So maybe ->getBody()
insted of ->getContent()
? But this could lead to confusion with the email's body...
I still don't see the value in changing __toString or it's meaning (the "string" representation of the header).
There should be three functions to get:
Subject: =?ISO-8859-1?Q?f=F6=F6b=E4r?= =?ISO-8859-1?Q?f=F6=F6b=E4r?= fööbär
But isn't there? __toString
, getRawValue
, getValue
I get that there's some inconsistency in getHeaderValue/getValue with addresses, but often for AddressHeader's you might only be interested in the first address, so I made it inconsistent so you didn't have to worry about AddressHeader potentially representing more than one address for a 'from' header for instance. I'm not sure what's worse though, both have their drawbacks imo :(
But yeah, that could've been a mistake. I'll give it some though. Maybe a convenient very explicit "getFirstAddress" "getFirstName" or something would've made more sense.

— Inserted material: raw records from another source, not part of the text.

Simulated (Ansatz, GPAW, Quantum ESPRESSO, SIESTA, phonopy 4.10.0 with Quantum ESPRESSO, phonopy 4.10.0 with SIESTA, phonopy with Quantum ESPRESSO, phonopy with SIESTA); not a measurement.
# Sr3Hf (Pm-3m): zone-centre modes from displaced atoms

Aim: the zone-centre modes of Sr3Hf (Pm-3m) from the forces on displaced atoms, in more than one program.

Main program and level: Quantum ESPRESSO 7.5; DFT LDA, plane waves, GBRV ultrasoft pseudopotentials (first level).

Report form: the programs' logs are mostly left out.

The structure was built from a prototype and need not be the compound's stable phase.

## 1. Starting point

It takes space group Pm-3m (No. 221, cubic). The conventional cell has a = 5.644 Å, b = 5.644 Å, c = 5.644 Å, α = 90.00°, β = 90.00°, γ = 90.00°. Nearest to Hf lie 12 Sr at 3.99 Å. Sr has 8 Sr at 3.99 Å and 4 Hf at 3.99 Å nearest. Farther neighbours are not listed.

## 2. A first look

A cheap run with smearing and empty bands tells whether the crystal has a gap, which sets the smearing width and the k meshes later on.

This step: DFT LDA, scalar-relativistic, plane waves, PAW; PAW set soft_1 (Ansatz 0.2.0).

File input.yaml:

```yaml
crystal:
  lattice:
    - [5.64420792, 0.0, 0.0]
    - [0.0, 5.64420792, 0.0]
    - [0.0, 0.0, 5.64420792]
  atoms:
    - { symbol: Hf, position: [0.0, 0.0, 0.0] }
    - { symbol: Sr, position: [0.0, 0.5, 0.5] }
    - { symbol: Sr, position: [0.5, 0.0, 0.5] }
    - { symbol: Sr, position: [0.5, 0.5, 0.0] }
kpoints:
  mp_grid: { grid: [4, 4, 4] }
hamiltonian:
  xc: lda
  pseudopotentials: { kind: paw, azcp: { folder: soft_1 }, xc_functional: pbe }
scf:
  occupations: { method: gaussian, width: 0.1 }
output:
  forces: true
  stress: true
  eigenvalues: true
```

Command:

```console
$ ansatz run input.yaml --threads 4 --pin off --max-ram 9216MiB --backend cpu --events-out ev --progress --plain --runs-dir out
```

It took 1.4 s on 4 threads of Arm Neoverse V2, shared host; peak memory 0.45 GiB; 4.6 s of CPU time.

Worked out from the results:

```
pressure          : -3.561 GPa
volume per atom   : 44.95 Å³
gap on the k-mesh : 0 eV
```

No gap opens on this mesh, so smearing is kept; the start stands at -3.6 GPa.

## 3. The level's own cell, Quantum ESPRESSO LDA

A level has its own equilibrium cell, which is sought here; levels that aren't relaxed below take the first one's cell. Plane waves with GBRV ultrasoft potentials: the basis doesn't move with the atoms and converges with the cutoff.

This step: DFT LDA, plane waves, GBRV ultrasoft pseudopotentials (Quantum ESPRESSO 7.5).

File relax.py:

And yeah, if we're to change it we'd have to deprecate getHeaderValue and getValue and change them to getHeaderContent and getContent (or Body).
But isn't there? __toString, getRawValue, getValue
No, since for a To
header, getValue()
only returns (a) the first address, and (b) just the email part of that. This behavior is deceptive IMO, since it gives the false impression that the first address is all there is!
In which situations would somebody only be interested in the first address?
I get what you're saying about AddressHeader being inconsistent with its getValue and acknowledge that. In your example though, Subject, getValue would give result 3.
I can think of quite a few examples where you might only care about a single address... the primary being if you're checking 'From' for an address, is it preferable to go if (count($fromHeader->getAddresses()) > 0 && strcasecmp($from->getAddresses()[0]->getEmail(), 'email@example.com'))
or is there value in being able to do if (strcasecmp($from->getValue(), 'email@example.com')
?
Yeah, sure the second is shorter - but how can you know in advance that the address you're looking for must be the first one?
I think you'd rarely care if 'from' contained more than one address, I think that's very uncommon.
In your example though, Subject, getValue would give result 3.
Yeah, sorry, I missed that cause I was misled by the "errors" caused by https://github.com/zbateson/mail-mime-parser/issues/130
I think you'd rarely care if 'from' contained more than one address, I think that's very uncommon.
I was about to say that, but was afraid you'd come up with some mailing list (or whatever) example ;-)
Anyway: What about To
and Cc
?
The real point is: If getValue()
(or getHeaderValue()
) returns the entire content for most headers, it cannot be that it just returns just some part for some headers! That's really deceptive!
So what I'm mainly suggesting is to change the function's behavior. And since this is a BC break, you consequently need to change its name too. And this is a nice opportunity to rethink the entire naming concept.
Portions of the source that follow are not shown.